The security professional will ensure that the software's functions and operations are not exposed and cannot be exploited. The importance of incorporating security from the start cannot be understated; it guides the security process and ensures that security remains a concern throughout software development. Without incorporating security from the initial phase, security can become an afterthought.

In the designing stage, the application's features and operational functions are clearly established. In this stage, incorporating security is a critical consideration because the security foundation for the software is established. This may include the following activities:

If the security professional has communicated the security concerns clearly, the developers can incorporate security into the coding. Several security guidelines and best practices that developers can follow when coding software include:

There are several other coding practices that developers must keep in mind. Creating software without these considerations may lead to security holes.

In the testing stage, the software is tested and retested to ensure that it is interoperable and functions as it should. Part of the testing involves a review of the software security structure. A security professional or an entire security team tests the software for least privilege, buffer overflows, injection attacks, error-handling risks, directory traversal risks, and more.

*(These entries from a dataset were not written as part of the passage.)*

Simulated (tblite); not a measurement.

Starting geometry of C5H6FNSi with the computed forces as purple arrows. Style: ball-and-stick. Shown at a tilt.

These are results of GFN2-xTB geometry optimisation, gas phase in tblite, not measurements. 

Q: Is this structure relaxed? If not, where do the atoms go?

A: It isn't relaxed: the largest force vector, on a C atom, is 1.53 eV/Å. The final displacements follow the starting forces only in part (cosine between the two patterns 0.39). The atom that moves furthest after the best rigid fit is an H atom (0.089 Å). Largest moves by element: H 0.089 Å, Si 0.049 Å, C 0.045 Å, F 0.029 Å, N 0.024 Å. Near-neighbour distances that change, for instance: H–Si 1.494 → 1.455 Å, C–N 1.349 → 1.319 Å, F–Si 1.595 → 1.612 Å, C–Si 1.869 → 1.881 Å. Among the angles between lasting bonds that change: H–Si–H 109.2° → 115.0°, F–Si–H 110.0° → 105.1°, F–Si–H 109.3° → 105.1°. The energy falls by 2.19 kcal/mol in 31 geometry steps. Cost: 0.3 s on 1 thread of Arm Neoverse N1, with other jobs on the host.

The final stage tests the software in a live production environment. Sometimes called penetration testing, it involves ethical hacking. With ethical hacking, professional hackers attempt to access and crash the software. The hacking occurs both by an outsider trying to access the software and by a malicious user within the network. The hacker's training and ability limits the value of ethical hacking.

Once security tests are complete and security requirements have been met, the software is ready for release. Although much security testing has been done, testing must continue throughout the lifespan of the software. In the deployment stage, the security professional monitors the deployment, searching for potential security threats and exploitable areas. As the software is deployed, the security professional may review the application's user manual, looking for security breaches or unforeseen threats. The deployment stage security plan may include:

Live production software can be under constant attack from malicious users. Over time, the software may become exploited and need to be maintained with security measures that meet the new attacks and threats. Maintenance is a critical component for overall software security. Maintenance security procedures may include:

Many developers may not fully appreciate the importance of incorporating security measures in each step of the development cycle. However, weaving security into the fabric of software development as a proactive measure will result in secure and robust software packages.

SSL uses various protocols for both encryption and hashing services. Hashing algorithms are used to verify the integrity of a data stream. They are not used for encryption. Hashing ensures that data has not been tampered with during transmission.

There are two hashing algorithm protocols to be aware of: Secure Hash Algorithm 1 (SHA1) and Message Digest 5 (MD5). MD5 offers a 128-bit hashing algorithm. SHA1 uses an algorithm with a 160-bit function. Although it provides more security than MD5, SHA1 can affect overall performance because it demands more system resources. Further, known vulnerabilities have been discovered with MD5.

As mentioned, SSL communication uses a symmetric key exchange to secure the communication channel. There are several key encryption protocols associated with symmetric key exchanges. These include:

With discretionary access control (DAC), information access is not forced from the administrator or the operating system. Rather, access is controlled by the information's owner. The level of access a user receives is based on the permissions associated with authentication credentials, such as a smart card or username and password combination.

DAC uses an access control list (ACL) to determine access. The ACL is a table that informs the operating system of the rights each user has to a particular system object, such as a file, directory, or application. Each object has a security attribute that identifies its ACL. The list has an entry for each system user with access privileges. The most common privileges include the ability to read a file (or all the files in a directory), to write to the file or files, and to execute the file (if it is an executable file or program).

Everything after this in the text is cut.